Woman’s genitalia as a social advocacy: The Artwork of Judy Chicago
When The Dinner Party (1974–79) was first premiered at the San Francisco Museum of Modern Art in 1979, the art installation was greeted with both amazement and shock by critics. During the exhibition, visitors were guided into a dimmed room paved with white tiles on which they could read the golden inscription of the names of 999 historical or mythical women of the western civilization. In the center, they found a massive triangular table with 39 place settings showcasing prominent women guests. Each theatrically-staged setting featured embroidered runners, eating utensils and an oversized vaginal ceramic plate.

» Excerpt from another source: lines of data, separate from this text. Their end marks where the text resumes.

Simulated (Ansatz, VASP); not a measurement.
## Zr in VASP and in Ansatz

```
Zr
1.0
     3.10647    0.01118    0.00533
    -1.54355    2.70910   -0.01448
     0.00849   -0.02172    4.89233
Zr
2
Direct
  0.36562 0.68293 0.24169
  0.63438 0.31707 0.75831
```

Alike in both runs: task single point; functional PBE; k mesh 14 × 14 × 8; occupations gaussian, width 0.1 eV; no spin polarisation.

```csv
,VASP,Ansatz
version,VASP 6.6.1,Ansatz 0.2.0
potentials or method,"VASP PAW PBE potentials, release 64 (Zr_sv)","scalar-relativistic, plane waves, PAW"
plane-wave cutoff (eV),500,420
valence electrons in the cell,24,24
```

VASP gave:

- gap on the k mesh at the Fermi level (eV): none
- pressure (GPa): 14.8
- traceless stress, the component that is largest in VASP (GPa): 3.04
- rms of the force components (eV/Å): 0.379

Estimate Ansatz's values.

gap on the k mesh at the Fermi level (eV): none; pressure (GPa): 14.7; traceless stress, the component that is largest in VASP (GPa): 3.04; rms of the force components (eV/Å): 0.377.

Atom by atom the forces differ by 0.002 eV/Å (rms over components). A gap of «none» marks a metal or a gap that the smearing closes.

The use of the female genitalia was not random. It was meant to de-eroticize and redefine the meanings associated with the female body in our patriarchal society. By doing so, Judy Chicago — the artist behind The Dinner Party — juxtaposes the glorified imagery of naked goddesses in ancient times with today’s denigration and censure surrounding the female body. She makes a direct connection between women empowerment and the need to forge a public arena in which female genitals are celebrated for their owner’s accomplishments instead of being objectified, vilified and forced to conceal by men. In the documentation of her work, she wrote:
“Beginning with prepatriarchal society, The Dinner Party demonstrates the development of goddess worship, which represents a time when women had social and political control (clearly reflected in the goddess imagery common to the early stages of almost every society in the world). The piece then suggests the gradual destruction of women by men, tracing the institutionalizing of that repression and women’s response to it.” (Chicago, 1999).
Citation
Chicago, Judy, and Edward Lucie-Smith. Women and Art: Contested Territory. New York: Watson-Guptill Publications, 1999. Print.
Gardner, Helen, and Fred S. Kleiner. Gardner’s Art Through the Ages: A Global History. , 2015. no. 14, pp. 921.